Pages

June 2, 2014

Who has the best plan to lift people out of poverty in Ontario?

May 6, 2009 was a memorable and uplifting day for me. And it happened in the Ontario legislature.

The Ontario legislature is not usually a place associated with uplifting memories. More often it’s a place known for acrimonious debate and other antics.

But on that memorable day, I was sitting in the balcony and watching the vote for third reading of the Poverty Reduction Act.

As the Poverty Advocate for Mennonite Central Committee Ontario and an active member of the 25 in 5 Network for Poverty Reduction, I had taken a keen interest in this legislation.

The Liberal Government had tabled Bill 152, as it was numbered, earlier in the year. It followed the introduction of Ontario’s first poverty reduction strategy in 2008. And it echoed poverty reduction legislation passed in Quebec a few years before.

I spent many hours in community meetings poring over the draft legislation and crafting recommendations to strengthen it. We met with members of all three parties to talk about the legislation and proposed changes.
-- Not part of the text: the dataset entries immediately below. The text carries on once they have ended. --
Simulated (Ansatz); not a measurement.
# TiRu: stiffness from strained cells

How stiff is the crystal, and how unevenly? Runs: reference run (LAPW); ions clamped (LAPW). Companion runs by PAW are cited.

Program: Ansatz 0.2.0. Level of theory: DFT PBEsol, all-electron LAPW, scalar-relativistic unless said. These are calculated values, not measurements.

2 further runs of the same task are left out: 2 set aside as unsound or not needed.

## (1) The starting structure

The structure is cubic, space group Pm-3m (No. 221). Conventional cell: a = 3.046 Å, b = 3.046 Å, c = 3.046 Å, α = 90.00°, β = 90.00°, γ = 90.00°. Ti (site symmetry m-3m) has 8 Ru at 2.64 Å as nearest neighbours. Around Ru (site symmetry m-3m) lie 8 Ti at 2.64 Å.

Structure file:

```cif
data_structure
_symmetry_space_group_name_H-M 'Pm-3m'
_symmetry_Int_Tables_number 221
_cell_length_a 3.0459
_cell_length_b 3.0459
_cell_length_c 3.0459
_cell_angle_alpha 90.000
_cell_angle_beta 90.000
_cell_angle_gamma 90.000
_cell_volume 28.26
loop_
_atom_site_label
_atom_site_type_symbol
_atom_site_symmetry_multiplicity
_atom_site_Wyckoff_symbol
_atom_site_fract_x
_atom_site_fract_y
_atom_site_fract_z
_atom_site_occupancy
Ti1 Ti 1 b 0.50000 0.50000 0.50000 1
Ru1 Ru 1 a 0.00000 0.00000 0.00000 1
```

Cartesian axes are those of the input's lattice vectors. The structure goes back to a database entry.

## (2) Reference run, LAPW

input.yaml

On that memorable day in May 2009, I watched as poverty reduction legislation which included many of the recommendations from community groups and also constructive amendments from the Progressive Conservatives and New Democratic Party was debated and voted on.  To my amazement, the Poverty Reduction Act was passed unanimously.

You might be sceptical. After all, voting to reduce poverty is like voting for motherhood and apple pie. Who could be opposed to it?